A long time ago, there was a town surrounding a castle that was surrounded by a moat and high walls. The lord mayor of the town lived in the castle. A few thousand people lived in the town that was ruled by that local lord mayor who was appointed by the king of the country.
The main income of the town was generated by fifty or so highly skilled craftsmen who worked in wood, silver, gold and leather. The rest of the people in the town were small farmers, herders or aids to the craftsmen. Some of the helpers were actually apprentices learning a craft, but many were not. The apprentices would spend some years with the expert craftsmen and then either set up their own shop or move to another near-by town to do so.

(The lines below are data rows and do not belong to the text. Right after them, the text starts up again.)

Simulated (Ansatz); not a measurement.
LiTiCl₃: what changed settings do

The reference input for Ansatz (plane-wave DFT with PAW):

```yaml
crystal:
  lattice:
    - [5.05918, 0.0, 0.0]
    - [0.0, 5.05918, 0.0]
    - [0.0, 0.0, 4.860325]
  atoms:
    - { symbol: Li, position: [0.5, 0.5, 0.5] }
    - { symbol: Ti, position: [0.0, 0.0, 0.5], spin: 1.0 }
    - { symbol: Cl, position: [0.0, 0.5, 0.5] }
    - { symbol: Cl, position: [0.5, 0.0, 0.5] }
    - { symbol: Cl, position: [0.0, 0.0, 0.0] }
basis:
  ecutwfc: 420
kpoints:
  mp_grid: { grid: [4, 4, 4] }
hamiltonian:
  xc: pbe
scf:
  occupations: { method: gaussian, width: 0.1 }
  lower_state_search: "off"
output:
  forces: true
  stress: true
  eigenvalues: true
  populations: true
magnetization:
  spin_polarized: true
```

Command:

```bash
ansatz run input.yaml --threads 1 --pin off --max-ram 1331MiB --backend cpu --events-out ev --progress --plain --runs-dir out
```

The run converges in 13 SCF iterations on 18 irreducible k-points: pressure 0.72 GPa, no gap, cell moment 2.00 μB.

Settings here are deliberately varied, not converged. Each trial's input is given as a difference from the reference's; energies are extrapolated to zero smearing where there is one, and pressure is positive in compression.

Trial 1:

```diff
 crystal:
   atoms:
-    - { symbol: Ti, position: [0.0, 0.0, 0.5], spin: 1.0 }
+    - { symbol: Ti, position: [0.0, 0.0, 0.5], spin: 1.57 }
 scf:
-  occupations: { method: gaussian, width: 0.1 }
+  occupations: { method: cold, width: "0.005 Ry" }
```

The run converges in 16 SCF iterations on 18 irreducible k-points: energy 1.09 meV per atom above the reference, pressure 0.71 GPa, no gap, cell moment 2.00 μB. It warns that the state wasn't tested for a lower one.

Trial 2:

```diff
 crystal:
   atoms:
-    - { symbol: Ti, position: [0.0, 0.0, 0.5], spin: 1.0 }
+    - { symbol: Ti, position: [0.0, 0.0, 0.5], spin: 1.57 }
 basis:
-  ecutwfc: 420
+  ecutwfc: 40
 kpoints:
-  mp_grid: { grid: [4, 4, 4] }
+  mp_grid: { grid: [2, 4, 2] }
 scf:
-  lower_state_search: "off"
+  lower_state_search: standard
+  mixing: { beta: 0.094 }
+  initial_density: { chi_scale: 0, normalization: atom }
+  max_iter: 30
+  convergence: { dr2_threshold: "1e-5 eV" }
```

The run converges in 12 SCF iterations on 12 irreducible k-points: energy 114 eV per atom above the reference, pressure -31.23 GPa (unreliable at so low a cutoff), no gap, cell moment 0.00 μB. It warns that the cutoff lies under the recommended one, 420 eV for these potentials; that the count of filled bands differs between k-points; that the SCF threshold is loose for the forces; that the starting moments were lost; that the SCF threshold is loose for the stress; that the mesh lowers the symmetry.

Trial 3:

The craftsmen were the leaders of the town. They planned the town’s business and generated the wealth that allowed the town to flourish and the lord mayor to remain in place. As long as the craftsmen were content, creating new wares, and generating wealth, the lord mayor was secure and the king who appointed him made no changes. In those days kings mostly wanted quiet plus the tax revenue collected from the craftsmen.
The town was known far and wide for its crafts which were sold to traveling salesmen who then went to the next town to ply their wares. Many people from other towns flocked to the craftsmen whose work was of the highest quality. Thus, was commerce many years ago.
One day the lord mayor of the town had an idea. Everyone in the town would now have equal say in the administration of the town’s business. Everyone would be treated the same. The craftsmen would not be the leaders. The intention of the lord mayor was to promote tranquility and keep the king happy, but it was the excellence of the craftsmen-leaders that allowed the town to thrive and the king to stay out of the town’s business. By reducing the influence of the craftsmen, the lord mayor also reduced the economic and political power of the town in the kingdom.
The craftsmen did not take kindly to the lord’s new idea. Furthermore, the farmers and herdsmen and apprentices whose stature seemed to be elevated were incapable of generating the wealth that the craftsmen had traditionally been depended upon to do and they had neither the wisdom nor the judgment of the craftsmen. Soon, the quality of the crafts degenerated as the morale of the craftsmen sunk. Apprentices no longer flocked to the craftsmen to learn the trade and the traveling salesmen found the town no longer an essential stop on their circuit. No people from other towns came to buy the crafts.
What is the lesson of the parable?
Often, in relatively small centers of excellence, there is an even smaller cohort of people upon whom the welfare of the entire enterprise is based. Reducing the influence of the most capable is not a formula for success, nor a pathway to greatness.
In human endeavors, there are the leaders and then there are the others. Often, it is the leaders upon whom the entirety of the welfare of the whole is based. Reducing the influence of the most capable does not create equality. It creates mediocrity.